Know a pro: Copyeditor
As you know, research, writing, and publishing are hard work. Fortunately, numerous professionals can support you along the way.
Welcome to my Know a Pro series, where I introduce you to helpful services and professionals who provide them. You know me as a coach and developmental editor, and this series will expand your network with people who provide additional services. Today’s spotlight is copyediting. My colleague Colleen O’Reilly is a freelance academic editor and owner of Colleen O’Reilly Editorial Services. She kindly agreed to be interviewed about what copyeditors do and when you might need one. You can find Colleen at www.colleenworeilly.com
“know a pro” card with photo of Colleen O’Reilly, her services, business name, and URL
What's your academic background and how did you get into editing?
I have a PhD in art history (I study the history of photography) and left grad school intending to pursue a faculty position, but within a few years began to feel like that wasn’t going to be possible for me. When casting about for ideas about how to pivot, I chatted with a friend who had gone into academic publishing, and she suggested I look into freelance editing. I took some courses, made a profile with the Editorial Freelancers Association (EFA), and through the generosity of others subcontracting with me and offering referrals, plus some good luck, I was able to launch this practice. I’ve been freelancing part-time while also adjunct teaching for about three years.
What kinds of academic writers and projects do you usually work with?
I have really leaned on my own research background and specialized in academic writing in the humanities: art history, film studies, philosophy, cultural studies, and other fields like that. I have worked with grad students and professors on dissertations, articles, and books. I have also done MFA theses, job applications, grants, and curatorial texts.
What services do you offer?
I offer developmental editing, line editing, and copyediting.
Tell us more about copyediting. How do you explain what it is to your writers? What do you enjoy about it?
I absolutely love copyediting; it is my favorite type of editing to do. I would describe it as cleaning up and fine-tuning a manuscript—polishing, tidying, perfecting, exploring its nooks and crannies. I am there to see the things the author can’t easily see, because of everything else they are doing, and to offer small changes that have a big impact. A copyeditor is there to look for inconsistencies in style and format, to know when you need a period and when you need a comma in a citation, to notice a word or phrase that you overuse, or to call out a confusing sentence construction. When I edit I am offering the author a glimpse into the impression that their manuscript creates and what the reading experience is like. And, I do this as someone who has written texts like this myself. I am familiar with humanities scholarship and with the challenges of academic writing, which I think helps authors trust me to provide feedback that is both useful and sensitive to their goals. I find copyediting enormously satisfying because I can provide this element of polish and attention to detail, which can make a great text come across even more powerfully.
How might a writer know when they are ready for copyediting? Or what is a typical phase in the writing process when copyediting happens?
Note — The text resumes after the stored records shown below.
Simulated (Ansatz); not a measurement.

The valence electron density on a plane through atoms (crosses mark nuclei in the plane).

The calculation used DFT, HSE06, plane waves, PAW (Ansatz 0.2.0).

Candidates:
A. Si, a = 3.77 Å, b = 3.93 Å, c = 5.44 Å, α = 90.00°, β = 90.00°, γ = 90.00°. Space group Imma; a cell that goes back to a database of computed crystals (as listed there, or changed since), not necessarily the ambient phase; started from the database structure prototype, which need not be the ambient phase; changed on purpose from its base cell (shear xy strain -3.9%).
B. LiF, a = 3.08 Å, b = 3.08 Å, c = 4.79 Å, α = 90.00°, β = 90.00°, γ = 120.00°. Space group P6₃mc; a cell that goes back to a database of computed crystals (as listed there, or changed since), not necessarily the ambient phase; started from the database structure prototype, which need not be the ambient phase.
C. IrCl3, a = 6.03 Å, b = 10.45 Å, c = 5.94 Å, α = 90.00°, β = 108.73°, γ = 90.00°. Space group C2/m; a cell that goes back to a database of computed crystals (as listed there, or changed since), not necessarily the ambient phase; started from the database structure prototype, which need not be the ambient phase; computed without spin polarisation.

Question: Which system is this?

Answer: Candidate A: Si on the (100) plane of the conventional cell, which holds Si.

I ask writers to think of it as the final stage of their process. I want them to think of their text as “done” before they hand it over for copyediting. I think the best way to understand the different kinds of editing is according to the type of changes that I’ll be suggesting—developmental editing means I am suggesting rewriting and rearranging (not worrying much about grammar, spelling, etc.), line editing means I am suggesting revisions on a small scale (sentences as opposed to paragraphs), and copyediting means I am ideally only suggesting changes on the level of words and punctuation marks (and not addressing content or organization at all).
So, you will get the most out of copyediting if you have done absolutely everything you can think of to your text, getting it to the point where you can’t find anything to fix. Then you can hand it over and know that you’re really getting the full benefit of someone else’s perspective. It will be things you couldn’t see yourself, an extra layer of professionalism on top of an already polished text. Your editor will be set up to offer you the most useful feedback possible, the most bang for your buck, as opposed to changes that might get lost in further rewrites. The more polished a text you send, the more polished it will be when you get it back.
In some cases, an academic journal or publisher will hire someone like me to copyedit a text after it has already been accepted or is under contract, and part of the priority there is to make sure the work adheres to their house style. (Copyediting happens before the text is set in the final page design, and then once the page proofs are done it is proofread.) But I also work for authors who have been asked by their publisher to take care of copyediting before they submit, who want help applying the publisher’s style to their work, or who just want to submit the most polished version of their text that they can.
How should a writer plan for copyediting in the process? How far out should they contact you, and when should they expect a project back?
A writer should plan time at the end of their project, the last phase before their deadline to submit, if they have one. They should plan to send their completed manuscript to an editor, give them time to do their edit, and then give themselves time to address the suggestions and make revisions. The way I work is that I only suggest changes, it is up to the author to review and accept or reject every single one—I want authors to know that they will able to see every single thing I have done in their text, no matter how tiny.
I can turn around an article in 1-2 weeks, and a book in 1-2 months, and in all cases while I definitely do take lots of last minute projects, it is best to contact an editor at least a few months in advance, especially for a book, to get on their calendar and agree to the dates when they will receive the text from you and when they’ll return it. And then for the author, dealing with copyediting suggestions can mean very quick, easy decisions about spelling or punctuation, but it can also occasionally require time—for example, it turns out there is an error in a reference that requires going back to an archival source they haven’t looked at in a few years or hunting down a book they no longer have handy. So writers should plan for that too.
How do your writers get money to hire you?
Most of the time they are drawing from a research or publication grant, or from funds that their department makes available for this purpose. Occasionally people pay out of pocket too, and I do offer discounts for students.
Is there a kind of writer or type of project you'd love to work on next?
I would love to keep working on academic books and articles in humanities fields, and because of my own research I get especially excited about things in art history, history of photography, science and technology studies, critical data studies, and other areas like that. I also am always excited to work with authors working on socially and politically important topics, writing about race, for example, or gender. I want to support people doing that kind of work and help get their ideas out there. I also would love to continue to work with curators writing for catalogues and with artists on the writing they have to do about their own work, such as artist statements and MFA theses. This is something I used to do a lot when I worked in a contemporary art gallery when I was younger, and it’s at the root of what got me into the field of art history in the first place—the specific complexities of writing about art.